Jump to content

User talk:LyssBlyss/sandbox

Page contents not supported in other languages.
From Wikipedia, the free encyclopedia

Peer Review Dona Bailey

[edit]

The lead to the Dona Bailey’s article is only one sentence, so unfortunately there are no brief descriptions of the articles major sections. However, the sentence does to a great job of given concise information as to who she is and what she is known for.

The article is well structured with no grammatical errors from beginning to end. Each section has a clear heading making it easy for a reader to comprehend. Everything is in chronological order starting with Dona Bailey’s early education, career and achievement, and lastly her recent years. For the most part each sections are balanced based off the information given. In the article the most important information is within the Atari section of the article. This sections withholds they most information compared to the other sections. All the major perspectives given in published literature were represented in the article. One significant one being that Dona Bailey was the only women to join Atari’s coin-op division in 1980.

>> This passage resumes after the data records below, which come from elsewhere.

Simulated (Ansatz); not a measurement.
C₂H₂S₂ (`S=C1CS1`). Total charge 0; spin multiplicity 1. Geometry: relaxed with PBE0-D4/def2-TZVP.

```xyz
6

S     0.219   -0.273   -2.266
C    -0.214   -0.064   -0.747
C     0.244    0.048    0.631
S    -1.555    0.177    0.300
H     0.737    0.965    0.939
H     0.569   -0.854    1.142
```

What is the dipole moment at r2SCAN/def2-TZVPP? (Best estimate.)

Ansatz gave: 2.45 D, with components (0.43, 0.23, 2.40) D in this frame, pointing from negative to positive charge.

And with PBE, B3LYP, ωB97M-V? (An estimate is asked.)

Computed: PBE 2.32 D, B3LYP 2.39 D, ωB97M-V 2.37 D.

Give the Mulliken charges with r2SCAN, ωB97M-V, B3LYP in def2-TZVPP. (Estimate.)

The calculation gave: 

The point of view of the article was not persuasive in any way possible. The writer gave neutral information about Dona Bailey’s success as a woman within the video game industry. The content in the article a lines with the sources used. I was able to check some of the link and they were able to take me to the sources.

As of right now there are no images incorporated into the article. I think it would be a nice to see an image of Dona Bailey, currently there’s only a photo of the arcade video game she created on her actually wiki page. If possible I think finding an image of Dona Bailey that fits under the copyright law would be great so there can be a face to the name.

Overall, I think there definitely was improvements into the quality of the article. A lot more detail was given in the years Dona Bailey spent with Atari and after. The article is very detailed into her education and career. To improve the article, I think adding information about her early childhood like where she grew up or anything type of family history would be interesting even if it’s one or two sentences. Due to the fact that the article begins with information centered around Bailey graduating high school there feels like there is a little gap missing.